How to Discipline Your Child as a Muslim

How to Discipline Your Child as a Muslim

Know that a child is a trust on his parents and his heart is an uncut jewel which is open to every inscription. So if good is presented to it, it will be raised on that and will share in the rewards with his parents or teachers. Yet if he becomes accustomed to evil, he will be raised on that and the burden of that will be around his neck and also around the necks of those who cultivated him on that. Thus, a child has to be protected, taught manners, well-trained, taught exquisite etiquettes and protected from negative peers. A child should become accustomed to receiving favours and rewards or love high standards as he will then waste his life in seeking that when he grows older.
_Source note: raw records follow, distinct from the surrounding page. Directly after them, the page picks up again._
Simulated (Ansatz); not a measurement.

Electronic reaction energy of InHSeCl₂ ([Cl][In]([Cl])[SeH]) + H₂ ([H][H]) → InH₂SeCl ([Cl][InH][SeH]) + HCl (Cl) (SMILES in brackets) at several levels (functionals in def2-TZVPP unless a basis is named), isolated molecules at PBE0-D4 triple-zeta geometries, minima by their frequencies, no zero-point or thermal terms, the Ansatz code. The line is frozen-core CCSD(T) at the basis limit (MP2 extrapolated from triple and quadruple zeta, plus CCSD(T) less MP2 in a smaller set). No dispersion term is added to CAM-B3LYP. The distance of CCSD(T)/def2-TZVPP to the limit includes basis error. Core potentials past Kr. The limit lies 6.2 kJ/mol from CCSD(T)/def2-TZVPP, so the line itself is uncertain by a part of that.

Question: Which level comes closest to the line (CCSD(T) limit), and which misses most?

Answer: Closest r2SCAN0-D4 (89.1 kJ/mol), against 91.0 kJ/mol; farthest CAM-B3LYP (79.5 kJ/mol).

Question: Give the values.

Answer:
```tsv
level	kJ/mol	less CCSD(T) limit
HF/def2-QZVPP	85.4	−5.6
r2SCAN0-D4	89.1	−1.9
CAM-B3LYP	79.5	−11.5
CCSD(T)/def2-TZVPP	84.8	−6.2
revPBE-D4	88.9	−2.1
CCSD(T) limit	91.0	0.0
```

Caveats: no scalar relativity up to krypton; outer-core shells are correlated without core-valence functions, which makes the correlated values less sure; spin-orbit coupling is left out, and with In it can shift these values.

Rather, he has to be observed from the start of his life and permit none but a woman of virtue and religion who consumes the halal should nurse and raise him; as the milk which arrives from the haram will have no blessing in it whatsoever.

If the first sign of puberty with a child is shyness this is a sign of nobility and is a glad-tiding of sound mind which helps in teaching the child manners in his life.

The first negative trait to take control of him will be greed for food, as a result a child has to be taught the manners of eating and become accustomed to eating a single load of bread at times and overeating should be made out to be vulgar to the child, and made out to be the way of wild animals.

He should be encouraged to like white clothing rather than silk garments, so that it becomes acknowledge by him that such material is of the attire of women and effeminate men.

He should also be encouraged not to mix with those children who are accustomed to luxury and comfort [i.e. spoilt].

He should start preoccupying himself in the library learning the Qur’an, the traditions, and narrations of the good people, so that love of the righteous people becomes ingrained in him. He should not memorise love songs or poetry and rhymes which discuss love and passion.

When beautiful manners and praiseworthy actions manifest in a child, the child has to be honoured as a result and rewarded in a way which makes him happy, the child is also to be praised in front of people for those good qualities. Likewise, if at times the child may do contrary to this, this is to be put aside and not exposed as he is to rather be admonished secretly and made to be fearful of people finding out. A child is not be admonished often as this will weaken his desire to listen to the one who reproaches him.

Similarly a mother should make the child become fearful of the father, and the child should be prevented from sleeping during the day as this will lead to laziness in the child. Yet the child should not be prevented from sleeping at night, but he should be prevented from sleeping on a soft bed as this will weaken his limbs.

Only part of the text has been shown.